First, the effect of gravity on bullet drop is completely unrelated to the distance traveled.

Second, any "updraft" substantial enough to counter the gravitational drop would need to be huge.

The best instructors will tell you that if it can't be proved mathematically it's just opinion. There are plenty of myths and urban legends in this discipline which are assumed be fact just because they are repeated often enough.
Tailwind and Headwind will cause a POI chage because it has an effect on the velocity of the bullet. Since the bullet is seeing an increase or decrease in drag from the wind that means that the bullet is getting there faster/slower.

Here is a section from exterior ballistics:
" In Section 2.0 we discussed the two physical forces, gravity and air drag, which act on a bullet traveling through the air. The trajectory of a bullet is completely determined by these forces after it leaves the gun barrel. The gravitational force does not depend at all on wind conditions, but the air drag force does, and it has a very important influence on trajectory. Drag on a bullet is determined by the velocity of the bullet RELATIVE TO THE AIR THROUGH WHICH IT TRAVELS. When the air moves, the drag on the bullet is different from what it is when the air is still. It is just this drag force difference that causes the bullet trajectory in a wind to be different from what it is in still air.

This is quite easy to see when the bullet flies in a headwind or tailwind only (no crosswind). Suppose that you fire a bullet with a muzzle of 3000 fps and a tailwind of 10 mph. When the bullet leaves the muzzle its velocity is 3000 fps relative to the ground, since you are holding the rifle still relative to the ground. The wind at your back blows toward your target with a velocity of 14.67 fps (10 mph). Then, at the instant the bullet leaves the muzzle, its velocity RELATIVE TO THE MOVING AIR is 2985.33 fps. If there were no wind blowing, the bullet's velocity relative to the still air would be 3000 fps. Since the relative velocity is lower, the drag is a little lower when the bullet leaves the muzzle. As the bullet rides the tailwind, the drag is lower than it would be if the bullet flew in still air all along the trajectory. With less drag, the bullet reaches the target earlier (time of flight decreases), it has more remaining velocity when it gets there, and it suffers less drop (impacts a little high).

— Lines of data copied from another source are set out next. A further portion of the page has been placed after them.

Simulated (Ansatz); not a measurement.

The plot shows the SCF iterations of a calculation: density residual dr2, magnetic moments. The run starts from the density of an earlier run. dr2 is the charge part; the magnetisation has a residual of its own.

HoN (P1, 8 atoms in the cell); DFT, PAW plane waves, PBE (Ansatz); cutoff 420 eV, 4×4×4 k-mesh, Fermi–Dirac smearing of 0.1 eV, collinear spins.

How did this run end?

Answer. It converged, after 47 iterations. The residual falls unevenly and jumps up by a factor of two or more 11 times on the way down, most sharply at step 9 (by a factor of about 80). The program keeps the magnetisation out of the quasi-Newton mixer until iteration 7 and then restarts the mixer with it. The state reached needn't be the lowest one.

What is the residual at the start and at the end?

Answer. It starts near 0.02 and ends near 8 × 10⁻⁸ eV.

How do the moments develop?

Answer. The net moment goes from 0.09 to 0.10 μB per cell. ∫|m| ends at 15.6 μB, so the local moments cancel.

If you were firing into a 10 mph headwind instead, just the opposite situation would happen. The bullet velocity relative to the air would be 3014.67 fps at the muzzle. Since the relative velocity is higher than it would be in still air, drag is higher when the bullet leaves the muzzle. As the bullet bucks the headwind, the drag is higher than it would be in still air all along the trajectory. Consequently, the bullet reaches the target later (time of flight increases), it has a smaller remaining velocity when it gets there, and it drops more (impacts a little low). "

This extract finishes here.